Operating and design data for the second unit were not obtained. Preliminary
calculations indicated that the combined emissions from these two units
might present air pollution problems. Therefore, estimates of design and
operating conditions were made for the second unit as shown in Appendix A.
It is emphasized that the data for the second plant are only our .estimates,
but will serve to Indicate the relative magnitude of the problems involved.
ESTIMATES OF TOTAL AIR POLLUTION
The hourly emission rate for the common air pollutants from coal
combustion were estimated for the first proposed unit of 550 megawatt
capacity. These estimates are shown in Table 1. There will be a few
occasions during the year when the unit will be run at the higher capacity
(630 mw.) to meet peak loads. On these occasions the pollutant emission
rate will be increased by about 15 percent.

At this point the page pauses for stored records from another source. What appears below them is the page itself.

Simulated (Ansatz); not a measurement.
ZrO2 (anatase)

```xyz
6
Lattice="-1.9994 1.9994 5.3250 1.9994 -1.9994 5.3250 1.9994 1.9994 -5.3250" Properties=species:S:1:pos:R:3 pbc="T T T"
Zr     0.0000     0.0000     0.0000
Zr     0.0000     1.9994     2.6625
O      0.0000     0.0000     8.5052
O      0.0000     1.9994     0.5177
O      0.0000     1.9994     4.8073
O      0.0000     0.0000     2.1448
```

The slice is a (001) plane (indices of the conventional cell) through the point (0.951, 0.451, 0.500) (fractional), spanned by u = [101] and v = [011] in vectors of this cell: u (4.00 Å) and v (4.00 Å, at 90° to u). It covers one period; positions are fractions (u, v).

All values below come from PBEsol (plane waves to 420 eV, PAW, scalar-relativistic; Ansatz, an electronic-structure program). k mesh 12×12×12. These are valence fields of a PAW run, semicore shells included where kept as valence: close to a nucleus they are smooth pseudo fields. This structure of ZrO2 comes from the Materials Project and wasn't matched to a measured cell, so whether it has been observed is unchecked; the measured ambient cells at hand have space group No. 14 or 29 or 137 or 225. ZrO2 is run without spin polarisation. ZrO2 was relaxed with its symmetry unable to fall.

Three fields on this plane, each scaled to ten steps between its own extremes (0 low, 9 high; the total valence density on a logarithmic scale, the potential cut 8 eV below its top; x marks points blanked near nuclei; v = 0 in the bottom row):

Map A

Similar estimates of pollutant emissions were made for both the 550
megawatt and the 750 megawatt units operating at normal loads. These estimates
are given in Table 2.
In the case of the 550 megawatt unit, the major potential pollutants
are sulfur oxides, nitrogen oxides, and particulate matter. It is proposed
to control particulate emissions with an electrostatic precipitator with a
design efficiency of 99 percent. This type of control Is probably the best
that can be applied within the economic framework of the utility industry.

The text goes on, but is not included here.